June 27, 2011
Opinions, U.K.

Why should we pay Ireland for its wind?

By Christopher Booker, The Telegraph, www.telegraph.co.uk 25 June 2011

Just when you think our Government’s obsession with wind power could reach no further heights of absurdity, we learn that it now plans for us all to shovel billions of pounds into the pockets of the Irish wind industry.

The idea proposed by Chris Huhne and Charles Hendry, our energy ministers, is that the Irish should build thousands more onshore and offshore windmills, heavily subsidised by British electricity users, to help us to meet our EU commitment that, within nine years, we must derive 32 per cent of our electricity from “renewables”.

The Irish Times reported that the head of the Irish Wind Energy Association said these windmills could have the “capacity” to generate an extra 10 gigawatts of electricity, half of it to be exported to Britain, earning Ireland “£1.6 billion a year”. But, as he knows, 10GW of capacity would only produce some 2.5GW of actual power. So for our £1.6 billion a year – more than half of it in subsidies – we would only receive some 1.25GW. This could be generated much more reliably, and at a tiny fraction of the cost, by a single large gas-fired power station.

In other words, this lunatic scheme will do little to help us meet our fanciful EU target of 14GW, which we haven’t the faintest hope of meeting, anyway.

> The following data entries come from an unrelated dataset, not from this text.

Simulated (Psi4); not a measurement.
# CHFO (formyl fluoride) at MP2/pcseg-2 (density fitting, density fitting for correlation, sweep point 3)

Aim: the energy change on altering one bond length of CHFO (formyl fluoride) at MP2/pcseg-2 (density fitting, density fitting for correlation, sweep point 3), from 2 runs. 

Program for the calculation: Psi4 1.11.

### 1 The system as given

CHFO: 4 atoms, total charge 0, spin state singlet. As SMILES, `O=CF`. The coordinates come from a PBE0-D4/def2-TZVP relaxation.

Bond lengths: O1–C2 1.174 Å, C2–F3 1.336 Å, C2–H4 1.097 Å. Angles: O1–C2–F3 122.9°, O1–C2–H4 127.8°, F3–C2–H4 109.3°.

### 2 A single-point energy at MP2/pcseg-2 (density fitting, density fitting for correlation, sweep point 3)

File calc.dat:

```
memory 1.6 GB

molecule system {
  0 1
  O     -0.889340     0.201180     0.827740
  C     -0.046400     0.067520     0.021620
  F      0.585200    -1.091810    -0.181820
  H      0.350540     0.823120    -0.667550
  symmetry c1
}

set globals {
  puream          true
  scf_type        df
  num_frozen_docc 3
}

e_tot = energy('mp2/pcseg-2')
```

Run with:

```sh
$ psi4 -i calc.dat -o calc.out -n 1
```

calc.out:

The bonanza for the Irish wind industry will offer little consolation to Ireland’s turf cutters, who have been told by Brussels that all peat-digging must stop because the bogs have been designated by the EU as “Special Conservation Areas”. Ireland’s bankrupt government has thus been sending out aircraft, helicopters and a small army of officials to spy on illegal peat-diggers, lest it is faced with whacking fines by Brussels for allowing such criminal activity.